11. A 220 V, 1000 rpm, 60 A separately-excited dc motor has an armature resistance of .5 ω. It is fed from a single-phase full converter with an ac source voltage of 230 V, 50Hz. Assuming continuous conduction, the firing angle for rated motor torque at (-400) rpm is _________
A. 122.4°
B. 117.6°
C. 130.1°
D. 102.8°
Answer: D
During rated operating conditions of the motor
Eb = Vt-Ia×Ra = 220-60×.5=190 V.
As Eb=Kmwm so
Km=190×60÷(2×3.14×1000) = 1.8152 V-s/rad.
Back emf at (-400 rpm) is
Kmwm = 1.8152×(2×3.14×(-400))÷60 = -76 V. Now Vt = -76+60×.5 = -46 V.
The average voltage of a single-phase full converter is 2×Vm×cos(α)÷3.14.
The output of the converter is connected to the input terminal of the motor so α = cos-1(-46×3.14÷2×230×1.414) = 102.8o.
12. The unit of angular acceleration in rad/s2.
A. True
B. False
Answer: A
Angular acceleration is defined as a derivate of angular velocity with respect to time. It is generally written as α. The unit of angular velocity in rad/sec and time is second so the unit of angular acceleration in rad/s2.
13. Calculate the value of the angular acceleration of the motor using the given data: J= 50 kg-m2, load torque = 40 N-m, motor torque = 10 N-m.
A. -.7 rad/s2
B. -.6 rad/s2
C. -.3 rad/s2
D. -.4 rad/s2
Answer: B
Using the dynamic equation of motor J×(angular acceleration) = Motor torque – Load torque: 50×(angular acceleration) = 10-40 = -30, angular acceleration=-.6 rad/s2. The motor will decelerate and will fail to start.

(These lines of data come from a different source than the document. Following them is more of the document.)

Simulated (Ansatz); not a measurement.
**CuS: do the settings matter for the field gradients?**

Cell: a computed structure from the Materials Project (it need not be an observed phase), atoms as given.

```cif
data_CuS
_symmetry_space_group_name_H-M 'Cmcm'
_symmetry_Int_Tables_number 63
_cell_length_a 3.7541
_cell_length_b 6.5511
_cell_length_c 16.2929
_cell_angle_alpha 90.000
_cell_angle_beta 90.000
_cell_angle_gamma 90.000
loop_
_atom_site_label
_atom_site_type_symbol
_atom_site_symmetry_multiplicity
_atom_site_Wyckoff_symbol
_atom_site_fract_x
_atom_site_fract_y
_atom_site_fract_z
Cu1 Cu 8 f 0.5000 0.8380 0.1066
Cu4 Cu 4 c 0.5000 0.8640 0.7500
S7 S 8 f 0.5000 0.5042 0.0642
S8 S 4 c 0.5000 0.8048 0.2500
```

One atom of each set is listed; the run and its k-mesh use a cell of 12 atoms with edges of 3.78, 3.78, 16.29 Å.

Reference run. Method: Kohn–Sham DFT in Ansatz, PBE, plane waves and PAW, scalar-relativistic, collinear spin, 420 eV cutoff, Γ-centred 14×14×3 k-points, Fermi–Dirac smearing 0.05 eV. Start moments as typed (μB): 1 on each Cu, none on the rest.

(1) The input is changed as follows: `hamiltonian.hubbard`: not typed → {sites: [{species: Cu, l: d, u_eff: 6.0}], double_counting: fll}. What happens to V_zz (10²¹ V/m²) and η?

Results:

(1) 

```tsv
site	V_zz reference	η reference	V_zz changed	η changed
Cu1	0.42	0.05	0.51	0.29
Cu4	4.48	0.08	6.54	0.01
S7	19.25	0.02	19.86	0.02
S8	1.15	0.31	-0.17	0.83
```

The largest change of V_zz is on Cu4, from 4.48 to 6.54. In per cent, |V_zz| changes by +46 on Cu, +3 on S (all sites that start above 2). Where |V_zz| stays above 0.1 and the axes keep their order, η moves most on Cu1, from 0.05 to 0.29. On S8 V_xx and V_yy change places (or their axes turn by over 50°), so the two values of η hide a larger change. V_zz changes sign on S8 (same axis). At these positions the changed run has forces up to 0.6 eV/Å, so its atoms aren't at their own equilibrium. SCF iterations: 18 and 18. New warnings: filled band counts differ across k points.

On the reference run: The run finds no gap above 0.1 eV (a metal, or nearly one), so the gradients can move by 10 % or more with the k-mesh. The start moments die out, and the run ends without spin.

14. The principle of step-up chopper can be employed for the ________
A. Motoring mode
B. Regenerative mode
C. Plugging
D. Reverse motoring mode
Answer: B
The step-down chopper is used in motoring mode but a step-up chopper can operate only in braking mode because the characteristics are in the second quadrant only.
15. A Buck-Boost converter is used to _________
A. Step down the voltage
B. Step up the voltage
C. Equalize the voltage
D. Step up and step down the voltage
Answer: D
The output voltage of the buck-boost converter is Vo = D×Vin ÷ (1-D. It can step up and step down the voltage depending upon the value of the duty cycle.
If the value of the duty cycle is less than .5 it will work as a buck converter and for a duty cycle greater than .5 it will work as a boost converter.
16. Which of the following converter circuit operations will be unstable for a large duty cycle ratio?
A. Buck converter
B. Boost converter
C. Buck-Boost converter
D. Boost converter and Buck-Boost converter
Answer: D
The output voltage of the buck converter and buck-boost converter are
Vo=Vin ÷ (1-D. and Vo = D×Vin ÷ (1-D) respectively.
When the value of the duty cycle tends to 1 output voltage tends to infinity.
17. Calculate the shaft power developed by a motor using the given data: Eb = 50V and I = 60 A. Assume frictional losses are 400 W and windage losses are 600 W.
A. 4000 W
B. 2000 W
C. 1000 W
D. 1500 W
Answer: B
Shaft power developed by the motor can be calculated using the formula P = Eb×I-(rotational losses) = 50×60 = 3000 – (600+400) = 2000 W. If rotational losses are neglected, the power developed becomes equal to the shaft power of the motor.
18. Which one of the following devices has low power losses?
A. MOSFET
B. IGBT
C. SCR
D. BJT
Answer: C
SCR is a minority carrier device due to which it experiences conductivity modulation and its ON state resistance reduction due to which conduction losses are very low.
19. Servo motors are an example of which type of load?
A. Pulsating loads
B. Short time loads
C. Impact loads
D. Short time intermittent loads
Answer: B
Servo motors are motors with control feedback. The motor can be AC or DC. This is an example of short-time loads. They have a high torque to inertia ratio and high speed.
20. Load torque of the crane is independent of _________
A. Speed
B. Seebeck effect
C. Hall effect
D. Thomson effect
Answer: A
The Load torque of the crane is independent of speed. They are short time intermittent types of loads. They require constant power for a short period.